I'm sorry, but you greatly misunderstand Lisp and how compilers work.

>C is not the foundation of computing. Why would you say this?

Because all the popular OSes, drivers, userlands, servers, GUI libraries, and compilers/languages are 99% written in C (or C++ which is close enough).

That's different. It means C is the most popular language in system programming. Makes so much sense when I explain above that C's prevalence is due to social and economic reasons given you argued it won a popularity contest. Hillary and Trump are also winning those right now if you want to argue how logical correctness and utility are connected to popularity. ;)
>That's different. It means C is the most popular language in system programming.

And the basis upon which computing sits upon.

Take away all C/C++ code and we have nothing or almost nothing.

Take away all Lisp/Scheme code and people will barely notice.

>Makes so much sense when I explain above that C's prevalence is due to social and economic reasons given you argued it won a popularity contest.

If by economic you mean "pragmatic" and "engineering considerations", then yes.

"Take away all C/C++ code and we have nothing or almost nothing."

In that meaning, it's true but only as an accident of history that has little to nothing to do with C's design itself.

"If by economic you mean "pragmatic" and "engineering considerations", then yes."

BCPL was whatever compiled on a machine from the 1960's. C was what compiled on a machine from the 1970's. ALGOL was engineered. C was what compiled and ran fast on old hardware. That's it.

http://pastebin.com/UAQaWuWG

The rest was social factors. Even when alternative languages did better, most people didn't adopt them. Most buyers also paid for performance per dollar totally ignoring reliability, security, maintenance, and so on. Unless you argue these don't matter, then the dominance of C and UNIX is once again due to something other than their technical merits. Plus, the fact that their problems stayed in... intentionally... once better hardware came online while other players fixed them in various ways.

> And the basis upon which computing sits upon.

How does being the basis follow from being popular

> Take away all C/C++ code and we have nothing or almost nothing.

We had Lisp machines in the 70s, Oberon system in the 90s, Forth systems basically throughout history... take away C and C++ and something else would've become popular. Probably Pascal, some random low-level Lisp dialect, or Forth, given that those were all reasonably popular in a similar timeframe as C. For something that is a ‘basis’, C had an awful lot of competition.

> Take away all Lisp/Scheme code and people will barely notice.

Well, aside from every Emacs and AutoCAD user in the world.

Also HN wouldn't exist, so there's that.

> If by economic you mean "pragmatic" and "engineering considerations", then yes.

C didn't won because of "engineering" or "pragmatic" reasons, it won because it run faster on cheap hardware, which was a big selling point. It wasn't a pragmatic choice, but a stupid and short-sighted one - but those tend to usually win. Computing in the last 30 years was done in spite of, not because of, C.

> And the basis upon which computing sits upon.

No, C is the basis of a lot of programs. It is not, nor could it be, the basis of a sane system of computation.
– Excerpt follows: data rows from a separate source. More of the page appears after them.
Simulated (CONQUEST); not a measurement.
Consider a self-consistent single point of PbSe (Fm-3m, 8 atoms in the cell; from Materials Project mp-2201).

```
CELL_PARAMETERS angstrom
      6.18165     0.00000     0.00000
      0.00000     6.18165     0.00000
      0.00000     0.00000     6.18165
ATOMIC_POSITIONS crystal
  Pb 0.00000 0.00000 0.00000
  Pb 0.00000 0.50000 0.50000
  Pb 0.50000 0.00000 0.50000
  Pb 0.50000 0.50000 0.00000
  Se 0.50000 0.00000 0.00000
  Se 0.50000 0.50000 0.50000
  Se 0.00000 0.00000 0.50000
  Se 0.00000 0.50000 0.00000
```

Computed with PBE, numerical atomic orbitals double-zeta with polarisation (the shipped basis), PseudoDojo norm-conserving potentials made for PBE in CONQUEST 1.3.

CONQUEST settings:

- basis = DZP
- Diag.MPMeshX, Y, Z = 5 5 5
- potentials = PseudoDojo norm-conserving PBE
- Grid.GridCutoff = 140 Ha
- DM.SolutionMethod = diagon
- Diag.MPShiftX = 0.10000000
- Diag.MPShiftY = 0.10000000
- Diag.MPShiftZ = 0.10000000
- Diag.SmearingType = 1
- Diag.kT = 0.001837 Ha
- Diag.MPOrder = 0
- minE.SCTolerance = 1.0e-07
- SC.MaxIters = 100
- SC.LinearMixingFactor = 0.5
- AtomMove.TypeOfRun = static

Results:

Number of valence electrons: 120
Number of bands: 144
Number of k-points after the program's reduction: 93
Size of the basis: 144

An historical accident driven by the facts that AT&T initially gave UNIX code for free to universities and some of those students went out to win the workstation market based on that free code, e.g. Sun.

If UNIX had been commercially licensed, like every other OS back then, the C foundation would never had happened.

That's ignoring all the computing work done before C. C and UNIX were huge steps back in computing, that we're only slowly beginning to recover from.
There a sentence from a famous women in the history of computing, I don't recall which one, about C setting the progress of compiler optimizations back to the dawn of computing.
Perhaps it was Fran Allen. In Coders at Work, she has quite a few things to say on the topic:

--- Begin Quote ---

-Seibel-: When do you think was the last time that you programmed?

-Allen-: Oh, it was quite a while ago. I kind of stopped when C came out. That was a big blow. We were making so much good progress on optimizations and transformations. We were getting rid of just one nice problem after another. When C came out, at one of the SIGPLAN compiler conferences, there was a debate between Steve Johnson from Bell Labs, who was supporting C, and one of our people, Bill Harrison, who was working on a project that I had at that time supporting automatic optimization.

The nubbin of the debate was Steve's defense of not having to build optimizers anymore because the programmer would take care of it. That it was really a programmer's issue. The motivation for the design of C was three problems they couldn't solve in the high-level languages: One of them was interrupt handling. Another was scheduling resources, taking over the machine and scheduling a process that was in the queue. And a third one was allocating memory. And you couldn't do that from a high-level language. So that was the excuse for C.

-Seibel-: Do you think C is a reasonable language if they had restricted its use to operating-system kernels?

-Allen-: Oh, yeah. That would have been fine. And, in fact, you need to have something like that, something where experts can really fine-tune without big bottlenecks because those are key problems to solve.

By 1960, we had a long list of amazing languages: Lisp, APL, Fortran, COBOL, Algol 60. These are higher-level than C. We have seriously regressed, since C developed. C has destroyed our ability to advance the state of the art in automatic optimization, automatic parallelization, automatic mapping of a high-level language to the machine. This is one of the reasons compilers are... basically not taught much anymore in colleges and universities.

--- End Quote ---

(taken from pp. 501-502)

>That's ignoring all the computing work done before C.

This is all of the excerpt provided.